However, all parties had contemplated that the DestiNY USA PILOT Agreement would have been signed prior to December 31, 2005, and, had that happened, there would have been no lapse in PILOT payments. The reason that PILOT payments did not continue as contemplated was that [*14]the City did not sign the DestiNY USA PILOT Agreement because it determined that Developers had not satisfied the contingencies in Ordinance 32. Had the City determined, as found by this court, that the contingencies had been satisfied, the PILOT payments would have been made pursuant to the DestiNY USA PILOT Agreement and there would have been no lapse in Developers' tax exempt status.

The court finds that there is no issue as to compliance with RPTL §412-a. Had the 1995 PILOT Agreement been extended, SIDA would have had to file an application pursuant to that section. See RPTL §412-a(2). However, in this case, there was no extension of the 1995 PILOT Agreement, and, thus, no application based on a modification was necessary.

There is an argument to be made that the new PILOT agreement requires a new application. If that is the case, it appears as though SIDA will process that application based on the affidavit of Vito Sciscioli that SIDA "is ready, willing and able to grant the financial assistance requested by PCO and approved in the Approving Resolution."[FN21]

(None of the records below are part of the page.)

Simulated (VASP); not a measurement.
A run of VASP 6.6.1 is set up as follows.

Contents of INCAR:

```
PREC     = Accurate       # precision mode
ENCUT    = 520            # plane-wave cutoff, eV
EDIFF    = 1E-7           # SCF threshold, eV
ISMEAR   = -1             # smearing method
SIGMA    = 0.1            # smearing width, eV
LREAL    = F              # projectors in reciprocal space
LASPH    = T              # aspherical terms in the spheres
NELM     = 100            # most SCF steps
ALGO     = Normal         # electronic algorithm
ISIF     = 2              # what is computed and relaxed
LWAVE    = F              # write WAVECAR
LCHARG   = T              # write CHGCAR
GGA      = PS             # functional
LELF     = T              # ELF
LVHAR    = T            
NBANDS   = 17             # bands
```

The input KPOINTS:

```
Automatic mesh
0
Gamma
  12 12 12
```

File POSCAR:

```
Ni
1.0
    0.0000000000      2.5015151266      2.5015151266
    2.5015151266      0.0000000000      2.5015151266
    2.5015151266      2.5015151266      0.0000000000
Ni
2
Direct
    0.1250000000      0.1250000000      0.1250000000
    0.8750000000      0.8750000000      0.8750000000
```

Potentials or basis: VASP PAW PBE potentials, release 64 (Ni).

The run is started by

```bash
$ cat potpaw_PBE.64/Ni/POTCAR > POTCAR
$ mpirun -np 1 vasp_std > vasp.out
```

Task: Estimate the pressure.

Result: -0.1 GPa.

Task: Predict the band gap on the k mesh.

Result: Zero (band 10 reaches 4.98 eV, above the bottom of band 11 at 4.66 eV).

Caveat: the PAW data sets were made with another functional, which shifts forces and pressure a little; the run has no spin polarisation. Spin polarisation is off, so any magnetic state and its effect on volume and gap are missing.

The 1995 Sale Agreement provides a closing date of November 15, 2007. The parties have differing views regarding the reason for the date of November 15, 2007 in the 1995 Sale Agreement. Developers argue that title to the Carousel Center must remain with SIDA pursuant to the 1995 Sale Agreement until November 15, 2007 unless prior to that date, Developers request that SIDA reconvey Carousel Center to them. SIDA argues that when it entered into the 1995 Sale Agreement, it did not intend that the real property tax exemption would be granted by SIDA for any period after December 31, 2005 absent an agreement by the City, PCO, and SIDA on an extension or amendment of the 1995 PILOT Agreement.

The 1995 Sale Agreement defines "closing date" as the date of sale of the Carousel Center by SIDA to Developers, "being no later than November 15, 2007." SIDA has stated that it did not intend that any real property tax exemption would be granted by it for any period after December 31, 2005 without a written agreement to that effect by the City, SIDA and Developers. However, as this court has previously found, the entry into such an agreement was contemplated and, in fact, would have been entered into, but for a determination by the City that Developers were not in compliance with Ordinance 32.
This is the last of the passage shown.